The police began the usual investigations but both the Gozo police and the Criminal Investigation Department could not make any headway. So Police Commissioner Salvatore Galea called for Inspector Carol Saliba.
Saliba had joined the Police department in 1917 as a clerical assistant and was appointed sub-inspector two years later. Between 1922 and 1929 he outclassed all his senior colleagues in crime detection and his record of success was outstanding. He succeeded where his seniors had failed, and his brilliant investigation of serious crimes, many of which had remained unsolved for many years, became legendary. For his zeal and skill, Saliba had been highly commended by Commissioner Saliba and by the judges of the criminal court.

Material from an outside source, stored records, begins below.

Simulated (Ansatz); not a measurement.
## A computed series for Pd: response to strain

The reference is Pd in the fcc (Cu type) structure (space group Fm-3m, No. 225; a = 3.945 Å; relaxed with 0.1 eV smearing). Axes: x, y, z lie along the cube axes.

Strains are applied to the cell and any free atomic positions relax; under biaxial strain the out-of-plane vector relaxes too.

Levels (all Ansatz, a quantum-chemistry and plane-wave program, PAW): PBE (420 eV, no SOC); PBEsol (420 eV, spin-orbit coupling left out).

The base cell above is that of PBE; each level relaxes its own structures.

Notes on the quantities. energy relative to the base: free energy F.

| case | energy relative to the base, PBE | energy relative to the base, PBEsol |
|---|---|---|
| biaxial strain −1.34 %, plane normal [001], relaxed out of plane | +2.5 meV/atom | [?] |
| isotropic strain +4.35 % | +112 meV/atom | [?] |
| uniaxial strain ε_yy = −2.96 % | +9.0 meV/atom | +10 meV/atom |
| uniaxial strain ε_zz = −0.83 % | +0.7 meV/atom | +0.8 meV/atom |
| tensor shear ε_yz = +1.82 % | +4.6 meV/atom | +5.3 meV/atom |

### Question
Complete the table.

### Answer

But notwithstanding this unique record, Saliba was never posted to the Criminal Investigation Branch, nor promoted to superintendent. In fact, he was passed over for this promotion no fewer than 13 times. When in July 1938 he was sent to Gozo to investigate Caruana’s atrocious murder, it is said that the Police Commissioner promised Saliba that, if he were to solve this case, he would secure the elusive promotion. The inspector must have realised that this chance was too good to miss, and he set about his task with evident relish.
The first murder suspect was Marianu Sarè, who was seen in the vicinity of the crime scene. Sarè was arrested, but after being interrogated he was released without charge. Six days later he made a statement to the police to the effect that on the day of the crime he had seen 37-year-old Wenzu Grech (Michael Angelo’s brother) take out a red-hot revolver from the forge and hammering it on the anvil.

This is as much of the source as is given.